Python's file operation should follow the libc convention as internally its implemented using C file IO functions.
Quoting from fopen man page or fopen page in cplusplus
For files open for appending (those which include a "+" sign), on
which both input and output operations are allowed, the stream should
be flushed (fflush) or repositioned (fseek, fsetpos, rewind) between
either a writing operation followed by a reading operation or a
reading operation which did not reach the end-of-file followed by a
writing operation.
SO to summarize, if you need to read a file after writing, you need to fflush the buffer and a write operation after read should be preceded by a fseek, as fd.seek(0, os.SEEK_CUR)
So just change your code snippet to
with open("test1.txt", "r+b") as fd:
print fd.read(4)
fd.seek(0, os.SEEK_CUR)
fd.write("----")
The behavior is consistent with how a similar C program would behave
#include <cstdio>
int main()
{
char buffer[5] = {0};
FILE *fp = fopen("D:\\Temp\\test1.txt","rb+");
fread(buffer, sizeof(char), 4, fp);
printf("%s\n", buffer);
/*without fseek, file would not be updated*/
fseek(fp, 0, SEEK_CUR);
fwrite("----",sizeof(char), 4, fp);
fclose(fp);
return 0;
}
It appears that this due to the behaviour of the underlying Windows libraries (which personally I regard to be in error) and nothing wrong with Python. On adding a flush() call between reading and writing (which is apparently good practice) I got an IOError with a zero errno, which is the same issue as discussed in this blog post.
From that post I found this Python issue which mentions the problem and says that the seek() call is actually the best workaround, along with a flush() every time you change from reading to writing.
All that taken into account, it seems the best way to write the code above such that it successfully runs on Windows is:
with open("testfile.txt", "r+b") as fd:
print fd.read(4)
fd.flush()
fd.seek(4)
fd.write("----")
Might be something to bear in mind for anybody attempting to write portable code.
have you tried flushing ?
fd.flush()
it is OS-dependant, as write uses the filesystem caching mechanism
Is it possible that the implementation missinterpretest "r+b"? Afaik "rb+" is for reading and writing in binary.

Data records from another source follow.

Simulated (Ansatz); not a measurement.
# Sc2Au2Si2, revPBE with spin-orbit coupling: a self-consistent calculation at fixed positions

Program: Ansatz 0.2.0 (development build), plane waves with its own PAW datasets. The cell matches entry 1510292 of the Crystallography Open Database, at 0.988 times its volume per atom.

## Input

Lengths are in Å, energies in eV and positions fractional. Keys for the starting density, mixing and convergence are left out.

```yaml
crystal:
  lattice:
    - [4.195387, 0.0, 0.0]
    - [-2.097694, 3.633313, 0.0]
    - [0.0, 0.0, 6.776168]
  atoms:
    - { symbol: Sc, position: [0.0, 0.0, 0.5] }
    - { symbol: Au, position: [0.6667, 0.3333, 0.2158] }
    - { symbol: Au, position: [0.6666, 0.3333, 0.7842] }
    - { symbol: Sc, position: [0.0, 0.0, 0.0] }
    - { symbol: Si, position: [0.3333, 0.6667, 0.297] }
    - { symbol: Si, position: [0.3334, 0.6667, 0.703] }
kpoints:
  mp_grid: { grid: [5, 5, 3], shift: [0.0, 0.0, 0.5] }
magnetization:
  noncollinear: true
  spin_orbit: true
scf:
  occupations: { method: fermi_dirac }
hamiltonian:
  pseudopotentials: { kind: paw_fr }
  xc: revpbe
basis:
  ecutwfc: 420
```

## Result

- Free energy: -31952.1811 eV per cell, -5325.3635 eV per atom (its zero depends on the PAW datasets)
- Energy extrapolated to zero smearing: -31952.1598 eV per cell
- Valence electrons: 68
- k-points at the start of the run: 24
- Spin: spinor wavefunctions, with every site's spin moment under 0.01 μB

Read pcap header length field with python

I have captured some packets using pcap library in c. Now i am using python program to read that saved packet file. but i have a problem here. I have a file which first have pkthdr(provided by lybrary) and then actual packet.
format of pkthdr is-
struct pcap_pkthdr {
struct timeval ts; /* time stamp 32bit */ 32bit
bpf_u_int32 caplen; /* length of portion present */
bpf_u_int32 len; /* length this packet (off wire) */
};
now i want to read len field, so i have skipped timeval and cap len, and printed len field using python in binary form.. the binary code which i got is-
01001010 00000000 00000000 00000000
Now how to read it in u_int32, i dont think it is correct value(too large), actual len field value should be 74 byte(check in wireshark).. so please tell me what i am doing wrong..
thanks in advance
Or have a look at the pylibpcap module, the pypcap module, or the pcapy module, which let you just call pcap APIs with relative ease. That way you don't have to care about the details of pcap files, and your code will, with libpcap 1.1 or later, also be able to read at least some of the pcap-ng files that Wireshark can produce and that it will produce by default in the 1.8 release.
Writing your own code to read pcap files, rather than relying on libpcap/WinPcap to do so, is rarely worth doing. (Wireshark does so, as part of its library that reads a number of capture file formats and supports pcap-ng format in ways that the current pcap API can't, but the library in question also supports pcap-ng....)
Have a look at the struct module, which lets you unpack such binary data with relative ease, for example:
struct.unpack('LLL', yourbuffer)
This will give you a tuple of the three (L = unsigned long) values. If the len value doesn't seem right, the byte order of the file is different from your native one. In that case prefix the format string with either > (big-endian) or < (little-endian):
struct.unpack('>LLL', yourbuffer)

Python EOF for multi byte requests of file.read()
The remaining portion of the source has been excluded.